If you run it 10 times, what would be the consequence? It would still be an error (as we are changing gene_count), but at least it is not yet committed to the disk. This dialect would be much more comfortable when doing exploratory data analysis – you could run it knowing that no external data would be damaged. In the next recipe, we are going to see an alternative to make re-running code less problematic.
In the next few recipes, we are going to see, with very practical cases, why pure functions can be very useful. But there is one specific case that would be cumbersome to explain with an example and as such, we are going to present the theory here.
Pure functions make parallelizing code much easier. Imagine a framework to execute distributed computing such as Dask or Spark. Such a framework has to deal with the potential case where hardware fails, and code needs to be moved and potentially repeated elsewhere. If your code writes to disk (as an example of a side effect) every time it’s run, it’s much more complicated for distributed frameworks to recover. If your code has no side effects, the distributed framework could repeat your function without any concern for data consistency. Indeed, many distributed frameworks do not allow you to have side effects in your parallelizable code. They also might frown at data structure mutability, something we are going to discuss now.
Another common trait of functional programming is that data structures are typically immutable. This is a tough concept to get around when you are used to imperative programming – the idea of programming without objects that change state over time. Here, we are going to see a simple example of making a function from the previous recipe work in an immutable way: that is, so that no objects are changed, and if we need to pass new information, we create new ones.

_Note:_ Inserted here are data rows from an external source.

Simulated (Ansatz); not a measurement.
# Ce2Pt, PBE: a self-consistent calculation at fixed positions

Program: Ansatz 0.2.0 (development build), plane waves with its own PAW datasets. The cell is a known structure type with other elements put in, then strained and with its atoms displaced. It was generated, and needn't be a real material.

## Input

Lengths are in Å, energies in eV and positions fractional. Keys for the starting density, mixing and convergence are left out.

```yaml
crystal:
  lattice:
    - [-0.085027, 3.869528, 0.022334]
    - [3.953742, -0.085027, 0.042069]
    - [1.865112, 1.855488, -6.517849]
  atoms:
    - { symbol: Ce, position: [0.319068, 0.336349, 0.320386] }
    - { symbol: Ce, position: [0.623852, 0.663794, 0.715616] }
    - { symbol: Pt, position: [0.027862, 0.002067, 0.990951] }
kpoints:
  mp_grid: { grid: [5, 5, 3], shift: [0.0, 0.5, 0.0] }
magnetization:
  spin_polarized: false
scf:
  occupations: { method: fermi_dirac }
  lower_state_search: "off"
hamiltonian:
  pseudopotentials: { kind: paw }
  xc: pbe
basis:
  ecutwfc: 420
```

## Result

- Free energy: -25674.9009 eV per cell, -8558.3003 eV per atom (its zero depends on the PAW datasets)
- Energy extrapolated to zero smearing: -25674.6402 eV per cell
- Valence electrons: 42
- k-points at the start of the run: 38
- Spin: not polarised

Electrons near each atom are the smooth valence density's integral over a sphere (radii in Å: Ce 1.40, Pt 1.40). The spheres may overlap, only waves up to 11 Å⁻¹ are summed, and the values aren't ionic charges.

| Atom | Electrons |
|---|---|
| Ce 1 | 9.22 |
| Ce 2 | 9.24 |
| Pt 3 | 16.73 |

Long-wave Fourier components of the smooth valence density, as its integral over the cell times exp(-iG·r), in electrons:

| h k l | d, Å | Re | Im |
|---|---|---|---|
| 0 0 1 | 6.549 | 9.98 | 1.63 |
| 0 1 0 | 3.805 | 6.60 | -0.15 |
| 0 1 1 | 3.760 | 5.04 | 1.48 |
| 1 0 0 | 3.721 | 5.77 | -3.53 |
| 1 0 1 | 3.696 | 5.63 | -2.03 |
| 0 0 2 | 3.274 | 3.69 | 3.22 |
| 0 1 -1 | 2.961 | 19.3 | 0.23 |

This recipe will give a short presentation on immutability from a data structure perspective. It will be, in a sense, the standard presentation that you can find in most books. Our main consideration, though, is to discuss mutability as a code design pattern, the topic of the following recipe. But for this, we need to understand immutability first.
We will be looking at two functions: one that mutates data structures and another that doesn’t. This will be done in the context of the example that we followed in the previous recipes of this chapter.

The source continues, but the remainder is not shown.